She has three people she considers mentors: her master thesis advisor Dr. Simpson, her Ph.D. advisor Dr. Forstner, and her Ph.D. advisor’s advisor Dr. Dixon.

"It is not because of their titles, but each one of them molded me into the scientist and teacher I am today. I often call Dr. Simpson a "walking library"; there is no vertebrate in Texas he cannot name," said Dr. Mali

According to Dr. Mali, he is an excellent teacher and everything she knows about wildlife management and conservation concepts she owes to him. He continues to be an inspiration to her while she is still developing her teaching techniques.

"Dr. Forstner and Dr. Dixon were both a great influence during my graduate education. They inspired me to work hard on the projects for days, months, years and, when I am really tired, to turn around and work some more.

She considers being where she is today as her greatest accomplishment. Dr. Mali was born and raised in a small village in Serbia.

"Serbia is a tiny country in southeast Europe, where political and economic instability made life difficult. I was lucky enough get an athletic scholarship and come to the U.S., and ever since I have taken advantage of every available opportunity. I would not be where I am today if not for my wonderful family, who is still in Serbia, and all the wonderful people I met here in the U.S.," explained Dr. Mali.

She has been playing volleyball since she was 10 and attributes that to what brought her to the United States.

"Growing up in Yugoslavia/Serbia was fun but it had its challenges. Trips to my grandparents’ farm were probably my most fond memories. Nonetheless, the Yugoslavia civil war of the early 1990s and then the bombings related to the Kosovo conflict of 1999, made living uneasy.

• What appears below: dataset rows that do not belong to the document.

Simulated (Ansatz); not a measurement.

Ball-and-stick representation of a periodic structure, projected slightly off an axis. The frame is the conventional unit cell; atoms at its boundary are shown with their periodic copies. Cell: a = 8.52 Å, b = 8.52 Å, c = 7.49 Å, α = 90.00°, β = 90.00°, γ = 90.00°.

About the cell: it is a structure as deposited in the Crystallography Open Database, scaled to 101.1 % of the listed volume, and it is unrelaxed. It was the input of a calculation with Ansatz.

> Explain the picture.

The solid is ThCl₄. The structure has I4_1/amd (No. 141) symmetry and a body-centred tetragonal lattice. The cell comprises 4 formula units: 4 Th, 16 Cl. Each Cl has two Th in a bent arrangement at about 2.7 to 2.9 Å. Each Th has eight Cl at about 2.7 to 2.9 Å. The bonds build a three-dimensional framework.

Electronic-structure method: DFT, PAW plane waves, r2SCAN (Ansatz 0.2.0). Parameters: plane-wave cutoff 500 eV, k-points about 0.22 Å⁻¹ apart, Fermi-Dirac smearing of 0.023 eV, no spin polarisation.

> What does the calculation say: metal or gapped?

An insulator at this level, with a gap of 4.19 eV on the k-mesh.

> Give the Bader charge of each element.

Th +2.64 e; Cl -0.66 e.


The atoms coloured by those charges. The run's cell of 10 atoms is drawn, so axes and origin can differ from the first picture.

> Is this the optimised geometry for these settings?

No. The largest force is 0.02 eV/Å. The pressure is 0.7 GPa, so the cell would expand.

"I remember the country having electricity restrictions with eight hours on and eight hours off shifts which sometimes required studying under the candles with lots of layers of clothes. But what does not kill you makes you stronger, right?" said Dr. Mali.

Her family--mother and two older sisters--are still in Serbia. Her mother is a retired music teacher and all the family on her father’s side, including one of her sisters, went to law school.

"I definitely broke the tradition," said Dr. Mali.